Juventus and his lawyers will be busy on two fronts in the next few months. The Turin’s prosecutors proposed sending Andrea Agnelli, Maurizio Arrivabene, Pavel Nedved, and several other executives to trial. Moreover, FIGC has opened a second investigation to look into their shady financial moves, Ansa reports.
If the preliminary investigation judge agrees, the officials will have to defend themselves from the accusations of false communications, obstructing the supervisory authority, market manipulation, and fraudulent misrepresentation. The club replied with a statement. According to Corriere della Sera, the detectives will send the paperwork to other DA’s offices to investigate teams, for instance, Atalanta and Genoa, that swapped players with the Old Lady.
While the process will take years, Juventus could face sanctions from the sports justice relatively soon. The federal prosecutor received the recent findings and will mull whether there’s enough to refer the team again, TuttoSport relays. It was previously acquitted for the plusvalenze.
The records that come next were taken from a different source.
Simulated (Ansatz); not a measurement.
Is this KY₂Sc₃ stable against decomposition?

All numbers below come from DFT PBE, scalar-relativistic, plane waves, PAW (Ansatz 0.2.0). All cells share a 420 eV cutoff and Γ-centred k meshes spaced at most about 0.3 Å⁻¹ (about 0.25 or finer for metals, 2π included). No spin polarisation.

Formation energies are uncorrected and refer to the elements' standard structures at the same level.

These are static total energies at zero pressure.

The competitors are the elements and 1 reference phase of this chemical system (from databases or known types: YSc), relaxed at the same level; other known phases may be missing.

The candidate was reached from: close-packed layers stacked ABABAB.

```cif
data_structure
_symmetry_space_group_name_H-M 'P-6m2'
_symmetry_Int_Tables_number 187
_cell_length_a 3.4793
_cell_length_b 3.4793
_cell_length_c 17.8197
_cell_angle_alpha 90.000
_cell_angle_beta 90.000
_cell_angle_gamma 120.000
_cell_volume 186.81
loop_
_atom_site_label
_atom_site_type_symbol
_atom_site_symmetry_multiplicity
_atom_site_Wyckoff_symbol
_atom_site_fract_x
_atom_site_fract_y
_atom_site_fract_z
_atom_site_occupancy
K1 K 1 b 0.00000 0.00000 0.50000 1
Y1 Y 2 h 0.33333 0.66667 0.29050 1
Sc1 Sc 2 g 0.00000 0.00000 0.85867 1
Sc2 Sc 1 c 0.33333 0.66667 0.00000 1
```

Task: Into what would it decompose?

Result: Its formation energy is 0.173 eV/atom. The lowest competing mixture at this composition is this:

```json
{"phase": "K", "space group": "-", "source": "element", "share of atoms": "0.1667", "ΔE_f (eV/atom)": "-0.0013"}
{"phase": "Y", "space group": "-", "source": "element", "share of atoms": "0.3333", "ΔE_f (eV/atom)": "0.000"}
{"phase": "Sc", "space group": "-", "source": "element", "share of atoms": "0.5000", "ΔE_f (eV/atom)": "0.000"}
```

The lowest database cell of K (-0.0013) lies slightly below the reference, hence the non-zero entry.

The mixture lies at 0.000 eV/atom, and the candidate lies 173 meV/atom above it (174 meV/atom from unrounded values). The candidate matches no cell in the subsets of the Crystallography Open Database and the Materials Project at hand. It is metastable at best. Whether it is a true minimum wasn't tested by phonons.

However, new elements could lead to different charges. There are rumored side letters with players and agents for agreements that weren’t included on the balance sheets. Such infractions could lead to penalization points, hefty fines, and suspensions. The bylaws indicate that the maximum sanction, relegation, is possible against sides that altered their finances to register for leagues. But the Bianconeri’s ownership always offset the losses with giant capital increases.
Our Take on the Possible Punishments Against Juventus
Agnelli and company did the right thing by resigning to avoid dragging the club into a lengthy legal battle, and most accusations will likely be statute-barred down the line. The side does risk something on the sports side if they really made unofficial deals that weren’t accounted for, though.